Hash table (also called hash map) is a data structure that implements an associative array abstract data type, a structure that can map keys to values.
┌────────────┐
│ Hash table │
├────────────┤
├────────────┤ ┌─────────┐ ┌─────────┐ ┌─────────┐
│ slot 1 ├─>┤ entry 0 ├─>┤ entry 1 ├─...──┤ entry n ├─...
├────────────┤ └─────────┘ └─────────┘ └─────────┘
├────────────┤ ┌─────────┐ ┌─────────┐ ┌─────────┐
│ slot 2 ├─>┤ entry 0 ├─>┤ entry 1 ├─>┤ entry 2 ├─...
├────────────┤ └─────────┘ └─────────┘ └─────────┘
│ ... │
├────────────┤
│ slot 255 ├─...
└────────────┘
A chained hash table fundamentally consists of an array of linked lists. Each list forms a slot in which we place all elements hashing to a specific position in the array (see figure above).
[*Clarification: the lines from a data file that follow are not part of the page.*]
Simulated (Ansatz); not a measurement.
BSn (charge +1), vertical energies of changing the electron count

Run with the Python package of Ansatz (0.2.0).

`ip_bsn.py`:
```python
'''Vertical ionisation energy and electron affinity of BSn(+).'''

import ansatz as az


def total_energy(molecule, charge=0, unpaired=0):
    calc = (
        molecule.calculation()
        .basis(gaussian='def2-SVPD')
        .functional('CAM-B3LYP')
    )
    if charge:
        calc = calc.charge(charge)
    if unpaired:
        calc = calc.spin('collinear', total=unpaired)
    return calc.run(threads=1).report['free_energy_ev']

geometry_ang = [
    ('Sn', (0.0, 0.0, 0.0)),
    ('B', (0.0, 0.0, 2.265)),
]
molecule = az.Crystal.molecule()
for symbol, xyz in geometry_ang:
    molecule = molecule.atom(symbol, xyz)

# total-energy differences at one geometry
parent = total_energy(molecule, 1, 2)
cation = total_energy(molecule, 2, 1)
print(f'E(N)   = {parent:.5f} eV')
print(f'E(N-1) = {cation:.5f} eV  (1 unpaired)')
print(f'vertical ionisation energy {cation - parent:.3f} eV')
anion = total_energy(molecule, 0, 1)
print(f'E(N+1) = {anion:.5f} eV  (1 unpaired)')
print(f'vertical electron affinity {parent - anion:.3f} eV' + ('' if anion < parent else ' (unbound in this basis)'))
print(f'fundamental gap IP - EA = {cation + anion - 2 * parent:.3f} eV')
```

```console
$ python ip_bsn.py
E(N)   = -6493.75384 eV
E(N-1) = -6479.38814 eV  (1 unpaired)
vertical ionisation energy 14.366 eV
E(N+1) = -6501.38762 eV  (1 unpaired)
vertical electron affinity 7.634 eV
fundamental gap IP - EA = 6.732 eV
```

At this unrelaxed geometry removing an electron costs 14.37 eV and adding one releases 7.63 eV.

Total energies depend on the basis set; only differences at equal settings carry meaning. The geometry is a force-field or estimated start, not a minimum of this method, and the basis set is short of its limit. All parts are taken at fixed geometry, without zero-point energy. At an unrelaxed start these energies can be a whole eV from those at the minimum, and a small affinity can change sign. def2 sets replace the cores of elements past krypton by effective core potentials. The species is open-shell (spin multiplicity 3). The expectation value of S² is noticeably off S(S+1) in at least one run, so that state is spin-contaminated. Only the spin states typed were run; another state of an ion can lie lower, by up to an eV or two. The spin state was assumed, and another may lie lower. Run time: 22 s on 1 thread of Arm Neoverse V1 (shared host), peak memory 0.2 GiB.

Hash collision is when two pieces of data in a hash table share the same hash value. The hash value in this case is derived from a hash function.
╔══════════════════╦════════════════════════════════════════════════╗ ║ Hash function ║ Description ║ ╚══════════════════╩════════════════════════════════════════════════╝ ┌──────────────────┬────────────────────────────────────────────────┐ │ one_hash │ h(x) = 1 │ ├──────────────────┼────────────────────────────────────────────────┤ │ first_ascii_hash │ h(x) = x[0] │ ├──────────────────┼────────────────────────────────────────────────┤ │ sum_ascii_hash │ h(x) = x[0] + x[1] + ... + x[len(x)] │ ├──────────────────┼────────────────────────────────────────────────┤ │ ror_hash │ for i in len(x): h(x) = x[i] xor (h(x) ror 1) │ ├──────────────────┼────────────────────────────────────────────────┤ │ length_hash │ h(x) = len(x) │ ├──────────────────┼────────────────────────────────────────────────┤ │ wsum_ascii_hash │ h(x) = 1*x[0] + 2*x[1] + ... │ ├──────────────────┼────────────────────────────────────────────────┤ │ crc32_hash │ ... │ └──────────────────┴────────────────────────────────────────────────┘
Collisions test is described on the figure below:
╔════════╗ ╔═════════════════════╗ ╔════════════════╗ ║ 824528 ║ ║ Load to hash table ║ ║ Get collisions ║ ║ words ║ >>> ║ and calculate words ║ >>> ║ number ║ ║ array ║ ║ duplicates ║ ║ ║ ╚════════╝ ╚═════════════════════╝ ╚════════════════╝
After analyzing the figures below, we can say that hashes sum_ascii_hash, crc32_hash and ror_hash can be used as 'good' hash functions.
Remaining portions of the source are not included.